Physics and Astronomy Colloquium: Dr. Alexander Hexemer, Oct. 20

The Department of Physics and Astronomy proudly presents a colloquium featuring Dr. Alexander Hexemer of the Lawrence Berkeley National Laboratory. Dr. Hexemer will present his talk, “Addressing the Data Challenge in Small Angle Scattering”, Tuesday, Oct. 20 at 4:10 p.m. in Webster B17.

Meet for refreshments before the lecture at 3:45 – 4:10 p.m. in the foyer on floor G above the lecture hall.

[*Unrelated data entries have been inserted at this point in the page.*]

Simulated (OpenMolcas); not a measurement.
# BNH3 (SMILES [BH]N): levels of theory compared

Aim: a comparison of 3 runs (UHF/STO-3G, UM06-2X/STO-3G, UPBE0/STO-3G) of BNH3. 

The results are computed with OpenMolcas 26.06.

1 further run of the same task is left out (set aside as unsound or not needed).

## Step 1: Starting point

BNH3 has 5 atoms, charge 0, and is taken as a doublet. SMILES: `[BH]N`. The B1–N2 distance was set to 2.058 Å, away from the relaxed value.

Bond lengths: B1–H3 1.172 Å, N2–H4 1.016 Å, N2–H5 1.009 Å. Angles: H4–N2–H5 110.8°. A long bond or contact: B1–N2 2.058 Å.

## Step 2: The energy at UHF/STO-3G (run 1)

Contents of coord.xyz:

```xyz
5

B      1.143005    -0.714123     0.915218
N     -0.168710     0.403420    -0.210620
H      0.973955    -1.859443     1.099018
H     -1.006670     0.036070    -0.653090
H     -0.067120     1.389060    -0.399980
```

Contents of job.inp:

Abstract: The advent of high brightness sources, fast detectors and the increasing need of time-resolved experiments in small angle scattering has created an unprecedented data deluge and the needs for combining X-ray science with computer science. Over the last few years we have worked closely with our computational research and supercomputer division to enable the use of supercomputers at scattering beamlines. The dream of such a superfacility would be immediate feedback for scientist during experiments. Such Real-time feedback to scientists during beamtimes is a capability critically needed, however, this dream has not been realized yet. Scattering methods like SAXS and GISAXS (Grazing Incidence Small Angel X-Ray Scattering) generates reciprocal space data that cannot be directly analysed for the underlying material structure. Rather, reverse Monte Carlo and other fitting methods are employed to reverse engineer the sample material. HipGISAXS (High Performance GISAXS) has been developed to run scattering simulations on massively parallel platforms such as the Oak Ridge Supercomputer Titan (OLCF), scalable to thousands of GPUs. Further, with inverse modelling algorithms available in HipGISAXS, such as particle swarm optimization, it can handle a large number of simulations simultaneously during the structure fitting process. In September of 2014 HipGISAXS was used in a real time demonstration that married the SAXS/WAXS beamline at the ALS with the data handling and processing capabilities at NERSC, and simulation capabilities of running at-scale simulations on Titan at OLCF. To accomplish the goal of real time data analysis, we fed the data management and workflow SPOT Suite infrastructure running at NERSC directly with data taken at the beamline. The data was reduced automatically and pushed into CADES at ORN using the high-performance data transfer capabilities of Globus Online. The demo involved the printing of organic photovoltaics using a slot‐die printer installed at the SAXS/WAXS breeamline. Over the span of 3 days many different organic photovoltaics were printed at the beamline and the crystal structure evolution during drying was recorded using GIWAXS. The entire progress of data collection, movement and fitting was monitored on a web dashboard.